January 18, 2008
There’s a great article at the AFL-CIO Blog published in time for the national holiday in Dr. King’s honor this Monday. This year, the annual AFL-CIO King Day celebration is in Memphis, the site of his last campaign and where he was assassinated while helping city sanitation workers gain a voice at work.
Students at the 2007 Carolina Labor School will recall seeing the powerful documentary about the Memphis sanitation workers’ strike that led up to Dr. King’s assassination. The film, At the River I Stand, explores the two months in Spring 1968 that transformed what started as a local labor dispute into a pivotal moment in the struggle for civil and economic rights in America.
Dr. King understood that there can be no civil rights for Americans without economic rights. Here’s an excerpt from his speech at the 1965 Illinois AFL-CIO convention:
“Negroes in the United States read the history of labor and find it mirrors their own experience. We are confronted by powerful forces telling us to rely on the goodwill and understanding of those who profit by exploiting us. They deplore our discontent, they resent our will to organize, so that we may guarantee that humanity will prevail and equality will be exacted.”
For the first time ever, workers at the Smithfield plant in Tar Heel, NC will have a paid day off to observe the Martin Luther King Holiday this year. Workers and supporters will hold an interfaith service on Monday in Fayetteville. Here’s an excerpt from an article in today’s Fayetteville Observer:
Officials at the world’s largest hog processing plant decided last month to add the holiday for its 5,200 workers. The new policy marks a shift from the company’s stance last January, when a few dozen workers — rallied by union organizers — walked off the job in protest of having to work on the King holiday.

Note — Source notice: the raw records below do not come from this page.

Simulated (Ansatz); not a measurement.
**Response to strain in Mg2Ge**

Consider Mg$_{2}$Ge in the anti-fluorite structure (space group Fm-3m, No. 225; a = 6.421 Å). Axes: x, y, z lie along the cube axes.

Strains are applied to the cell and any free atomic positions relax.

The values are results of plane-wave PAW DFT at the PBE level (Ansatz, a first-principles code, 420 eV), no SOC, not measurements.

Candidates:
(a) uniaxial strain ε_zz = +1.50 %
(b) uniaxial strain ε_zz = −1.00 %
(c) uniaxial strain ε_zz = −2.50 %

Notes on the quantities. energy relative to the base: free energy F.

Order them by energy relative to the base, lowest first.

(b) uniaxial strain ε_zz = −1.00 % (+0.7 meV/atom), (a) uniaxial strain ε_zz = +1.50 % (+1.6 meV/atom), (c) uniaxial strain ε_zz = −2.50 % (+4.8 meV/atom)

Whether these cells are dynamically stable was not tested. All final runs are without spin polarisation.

“Dr. King stood for workers’ rights, and if he were alive today we know he would be fighting with us to help stop the abuse and make conditions better at the plant,” said Julia McMillian, a worker at the Tar Heel plant. “We know that he would appreciate this victory that we fought for.”
This Monday, January 21, 2008, we can all honor Dr. King as a champion for workers by keeping alive in our hearts and minds the connection between civil rights and economic justice, which he carried with him to the very end one fateful day in Memphis forty years ago.